At last, juicy Western Australian plums are hitting their peak and what a treat they are. With beautiful rich colour, soft smooth skin and a sweet fresh aroma, just wait till you taste them. Yes, it’s been quite a wait for the for these jewel coloured beauties but now they are ripe and ready and the prices are very reasonable.
Mid-January to February is the best time for plums with an abundance of large sweet and delicious fruit coming from right throughout WA, including the Hills, Donnybrook and Manjimup.
There are around 200 different varieties of plums to choose from at various stages of the season so it’s a bit tricky to select by variety. It’s more common to know the flesh colour and style that you prefer. In the coming weeks the firm yellow flesh varieties like Black Amber and Amber Jewel will take the spotlight so there is no time to waste if you’re a serious plum fan.
Although every plum differs to some degree in colour, size and taste, the two main categories are; European plums and Japanese plums. European plums are oval-shaped and about 5 – 6cm long with a range of pink to purple skins. Flesh can range from yellow, to creamy-white, to blood red. Japanese plums are round to heart-shaped, 5 – 8cm long and their skin colour can range from yellow to red. Their flesh can be yellow, amber or yellow with red.
Plums do not continue to sweeten once they are picked so choose carefully. Ripe plums lose their glossy sheen, so this is the best guide for the naked eye. Also ensure smooth skin that is free of blemishes, soft spots or discolouration. If you have purchased plums that are a little firm they may be left for a day or two at room temperature to soften. Alternatively, use up any plums past their prime by poaching in a light syrup for a delicious topping to ice-cream, yogurt or morning cereal.

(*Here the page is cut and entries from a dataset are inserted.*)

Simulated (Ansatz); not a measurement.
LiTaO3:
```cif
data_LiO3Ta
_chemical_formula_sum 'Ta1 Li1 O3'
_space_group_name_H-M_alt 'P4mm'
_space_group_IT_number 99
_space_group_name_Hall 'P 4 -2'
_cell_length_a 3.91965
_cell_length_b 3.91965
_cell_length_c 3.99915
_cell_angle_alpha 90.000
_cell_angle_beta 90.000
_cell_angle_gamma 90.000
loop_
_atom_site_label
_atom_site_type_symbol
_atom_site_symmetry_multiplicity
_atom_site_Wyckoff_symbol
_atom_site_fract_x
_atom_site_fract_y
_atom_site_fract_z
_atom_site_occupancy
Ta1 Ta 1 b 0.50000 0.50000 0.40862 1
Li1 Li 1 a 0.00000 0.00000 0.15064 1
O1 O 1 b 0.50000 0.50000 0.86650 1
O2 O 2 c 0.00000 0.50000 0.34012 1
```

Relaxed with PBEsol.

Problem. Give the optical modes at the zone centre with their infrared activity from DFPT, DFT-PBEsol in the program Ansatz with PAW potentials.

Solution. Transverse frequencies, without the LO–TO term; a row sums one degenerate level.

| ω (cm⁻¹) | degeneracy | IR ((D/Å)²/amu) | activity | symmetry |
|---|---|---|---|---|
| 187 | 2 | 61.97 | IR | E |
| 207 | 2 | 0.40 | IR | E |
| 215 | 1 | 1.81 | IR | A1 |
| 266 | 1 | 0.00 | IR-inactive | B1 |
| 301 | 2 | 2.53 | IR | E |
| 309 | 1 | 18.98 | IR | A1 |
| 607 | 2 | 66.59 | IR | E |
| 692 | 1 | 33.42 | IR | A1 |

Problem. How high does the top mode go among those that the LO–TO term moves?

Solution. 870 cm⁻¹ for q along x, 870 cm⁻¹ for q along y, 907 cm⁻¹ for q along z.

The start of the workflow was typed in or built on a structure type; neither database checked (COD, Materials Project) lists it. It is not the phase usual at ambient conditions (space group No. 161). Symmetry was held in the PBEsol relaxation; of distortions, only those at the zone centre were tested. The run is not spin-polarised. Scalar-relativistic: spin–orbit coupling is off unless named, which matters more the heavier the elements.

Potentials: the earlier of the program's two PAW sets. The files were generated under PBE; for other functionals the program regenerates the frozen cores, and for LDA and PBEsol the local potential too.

Fresh plums make a quick, healthy and delicious snack on their own. A cold plum straight from the fridge makes a refreshing treat on a hot day. Ripe plums should keep this way for around five days. They are also ideal for juice, jams and chutneys, and make fantastic fillings for pies, tarts and cakes.
Enjoy Western Australian plums while they are at their peak, right throughout summer.
Plum, yoghurt muesli pots
- 8 blood plums halved with stones removed
- ½ cup brown sugar
- 400 g thick Greek yoghurt
- 1½ cups toasted muesli
- Place the plums onto a baking dish lined with baking paper, sprinkle with brown sugar and ½ cup water, cook under a preheated grill until the plums are soft.
- Divide half the plums between four serving glasses, top with yoghurt, muesli and finish with remaining plums and syrup.
Plum dessert cake
- 8 plums halved with stones removed
- 3 tablespoons butter
- ⅓ cup sugar
- 1 tablespoon extra sugar
- 1 teaspoon vanilla
- 1 egg
- ⅓ cup buttermilk
- ¾ cup self-raising flour
- Heat oven to 180°C. Grease and line a 23cm round cake tin.
- Whisk together butter and sugar till creamy. Add egg, vanilla and buttermilk. Whisk till well combined. Fold through sifted flour till batter is smooth then pour into prepared cake tin.
- Arrange plum pieces onto cake. Sprinkle with extra tablespoon of caster sugar. Bake for 25 – 30 mins or until cake is cooked when tested. Cool to room temperature. Serve with a dollop of cream and dusted with icing sugar.
What’s fresh in the market place for February
Amber jewel plums: A lovely large, red heart-shaped fruit that was developed here in WA. The rich gold-coloured flesh is sweet and juicy even when the fruit is firm. Buy plums with plenty of colour, a somewhat dull skin and just a little softness. Ripe plums lose their sheen, so the best guide to plum ripeness is to look for plums with an all over dull colour. For great tasting plums, correct storage and handling are important. If your plums seem a little firm they may be left for a few days at room temperature to soften. Store ripe plums in the refrigerator. Plums are ideal for juice, syrups, jams, chutneys and make fantastic fillings for pies, tarts and cakes.
Donut peaches: A unique white fleshed peach, small and flat with a sunken centre (shaped like a doughnut). Can be eaten firm or soft and are naturally sweet and juicy. They’re a huge hit with kids, as they are easy to hold in hand, easy to eat and have great novelty factor.
Bartlett pears: Another lovely new-season delight, Bartlett Pears are the first of the autumn pome fruits to arrive in the market. Look for a light green to yellow pear, or a red-green in the case of ‘Red Sensation’ Bartlett’s. They’re medium sized and are sweet and aromatic with the Red Sensation being slightly tarter. These pears are a good all-rounder being suitable for both cooking and eating fresh. To test for ripeness, the flesh near the stem should give when gently pressed. It’s often best to buy them quite firm and let them ripen at room temperature for a couple of days, however remember that pears ripen from the inside out, so don’t leave them too long. Pears and a strong cheese such as a blue or a goat’s cheese are a gorgeous combination.
Celery: Select celery with fresh looking leaves and tightly formed stalks. Use finely sliced celery to add crunch and flavour contrast to salads, especially an Asian-influenced brown rice version drizzled with sesame oil and a dash of rice wine vinegar. Sliced portions are the perfect New Year detox substitute for a cracker to dip into hummus and tzatziki.
Swiss brown mushrooms: Plenty of flavour and just the right size for popping into summer salads, rice pilafs and pasta dishes. These nutty brown mushrooms work well with Asian flavours such as chilli, ginger and coriander; try stir-frying in the above plus a dollop of hoisin sauce and serving with honey glazed pork and steamed greens.